The regional monopoly, which provides water for 2.3mn customers across Kent, Sussex, Surrey and Berkshire, is already on regulator Ofwat’s watch-list for financially at-risk companies.
In accounts filed in January, SE Water’s parent company, HDF Holdings, said its shareholders lent its Luxembourg-based financial subsidiary £150mn to replace third-party debt that was due to be repaid in December. The parent company’s owners include NatWest’s pension fund, a Canadian pension fund and an Australian infrastructure investor.
The loan decision underscores the stretched finances of several of the water companies in England and Wales, which are struggling with higher interest rates on their debt at a time when they are under pressure to invest in infrastructure. The 16 regulated water companies have racked up £64bn in borrowings after being privatised with no debt 34 years ago.

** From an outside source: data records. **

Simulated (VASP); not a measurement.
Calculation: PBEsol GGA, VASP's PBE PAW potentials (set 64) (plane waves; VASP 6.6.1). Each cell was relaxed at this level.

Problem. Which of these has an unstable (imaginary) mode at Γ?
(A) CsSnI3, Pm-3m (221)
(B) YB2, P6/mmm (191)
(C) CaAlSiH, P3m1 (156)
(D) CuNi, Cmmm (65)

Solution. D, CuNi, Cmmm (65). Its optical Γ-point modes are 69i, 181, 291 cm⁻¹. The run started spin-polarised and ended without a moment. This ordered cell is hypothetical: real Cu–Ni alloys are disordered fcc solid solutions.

Financing costs at the SE Water group increased by £56.2mn to more than £130mn in the year to 31 March 2023 as the bonds it had issued rose in line with inflation, HDF’s accounts showed.
HDF warned that a future “severe but plausible” downside scenario “where it is hit by higher energy, chemical and operational costs” could provoke a “trigger event” in the South East Water group. In this situation, the refinancing enabled the interest on the shareholder loans to be added to the capital on the group’s balance sheet, the accounts said.
Adam Leaver, professor of accounting at Sheffield University, said the “holding company is sinking in debt”.
“This switch to shareholder loans is unlikely to resolve the basic leverage problem and suggests that problems are storing up for the future.”
South East Water Ltd, the only part of the group regulated by Ofwat, posted a £74mn pre-tax loss compared with a loss of £37.2mn the previous year. Despite this, it paid a £9mn dividend for the year ended March 2023 and has asked Ofwat to approve a 20 per cent increase in customer bills between next year and 2030, even before inflation.
SE Water said: “In common with many utility companies, South East Water’s cost of financing increased year to year predominately due to the inflationary environment. The loss before tax was due to the increase in finance costs and operating costs in the year.”
Last June, the company failed to deliver water to thousands of customers for more than a week, prompting an investigation by Ofwat.
Consequences could include fines or being brought under the government’s special administration scheme for restructuring or sale, said Ofwat. However, industry sources believe that to be unlikely.
The group’s loan comes as concerns grow over the financial stability of Thames Water, which is struggling under an £18bn group debt mountain.
Several water companies need shareholders to inject cash to improve operations and pay down debt. However, in some cases, including Thames Water, the cash injection has been received from shareholders in the form of a loan rather than fresh equity.
SE Water declined to clarify the interest to be paid on the new shareholder loan. In a statement, Andrew Farmer, chief financial officer, said: “Refinancing loans that are reaching maturity is an activity in the ordinary course of business and in this instance the decision was taken to refinance the loan through shareholder loans rather than through external debt.”
SE Water has £1.23bn of borrowings and the second-highest regulatory gearing — the debt a company has as a proportion of its regulatory capital base — at 74 per cent, below Thames Water’s 80 per cent, according to Ofwat. The amount of equity in the company shrunk 60 per cent from £162,958 at 31 March 2022 to £64,774 a year later.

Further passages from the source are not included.